The National Hockey League season isn’t even two weeks old and already I am sick and tired of hearing/reading/tweeting/discussing suspensions and what players did to deserve them.
Enough! What happened to talking up great goals? Dissecting great plays? Revelling in teams’ great starts? Languishing in their poor ones? If there are two things in sports I do not care about…they are how much a player makes and how long a suspension should be.
I got fully immersed in sports in the late 1960s. I remember watching the Tigers come back on the Cardinals to win the 1968 World Series. I remember the Miracle Mets of ’69. I remember Bobby Orr’s flying-through-the-air Stanley Cup-winning goal. I loved the Steel Curtain in Pittsburgh. The Broad Street Bullies were fun to watch and detestable – all at the same time. Watching Rick Barry lead the Golden State Warriors to a who-the-hell-thought-that-would-happen 1975 NBA World Championship was fascinating. (Working with Barry 25 years later was extremely cool).

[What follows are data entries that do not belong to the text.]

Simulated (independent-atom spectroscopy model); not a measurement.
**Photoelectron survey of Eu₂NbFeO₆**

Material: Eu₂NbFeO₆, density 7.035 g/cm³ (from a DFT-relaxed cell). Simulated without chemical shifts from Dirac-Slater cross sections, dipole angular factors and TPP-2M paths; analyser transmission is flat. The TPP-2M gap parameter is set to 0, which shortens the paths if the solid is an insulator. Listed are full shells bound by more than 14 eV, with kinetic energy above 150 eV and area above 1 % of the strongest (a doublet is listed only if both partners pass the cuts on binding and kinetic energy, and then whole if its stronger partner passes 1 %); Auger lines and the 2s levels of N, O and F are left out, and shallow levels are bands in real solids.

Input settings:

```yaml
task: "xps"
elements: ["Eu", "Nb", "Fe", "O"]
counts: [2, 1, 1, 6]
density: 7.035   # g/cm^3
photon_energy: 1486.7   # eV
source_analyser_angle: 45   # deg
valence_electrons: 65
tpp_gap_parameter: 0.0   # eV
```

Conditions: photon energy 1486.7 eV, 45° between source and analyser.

The point is that I got interested in sports because of…the sport. The great plays. The superb athletes. The absolute drama of the event. Today’s preoccupation with dollars and dimwits (yes, I mean you, James Wisniewski) is really starting to wear thin.
I don’t know how the hell young men and women today are to begin embracing the game – any game – by simply appreciating its beauty. It’s simplicity. We are innundated with “the cap.” Why this guy or that guy was sent to the minors. Why the goaltender of the Stanley Cup champions can’t simply return to the same job the next year. That’s nuts!
If I wanted to get a full serving of finances with my sports, I would have become an accountant at a golf course. I don’t care if so-and-so is earning the money paid to him. I care if he’s playing well. Is he working hard every game? Is the coach exploiting his strengths and concealing his weaknesses? Everything today has to compare something to something else. Is Player A a better bargain than Player B? I don’t care.
I understand that players must be disciplined for indiscretions, but why must the vortex of speculation immediately begin discussing how long the suspension should be? The NHL will decide. That’s their job. And what’s hilarious is the surrounding discussion about the relative merits of the number of games received. That talk is centred around players who won’t even be participating in the next game!
I just want to enjoy the sports. I want to watch elite athletes do what they do best. And I truly do not care how much they get paid to do it. Or how many thousands of dollars they won’t be getting by having to sit out the next three.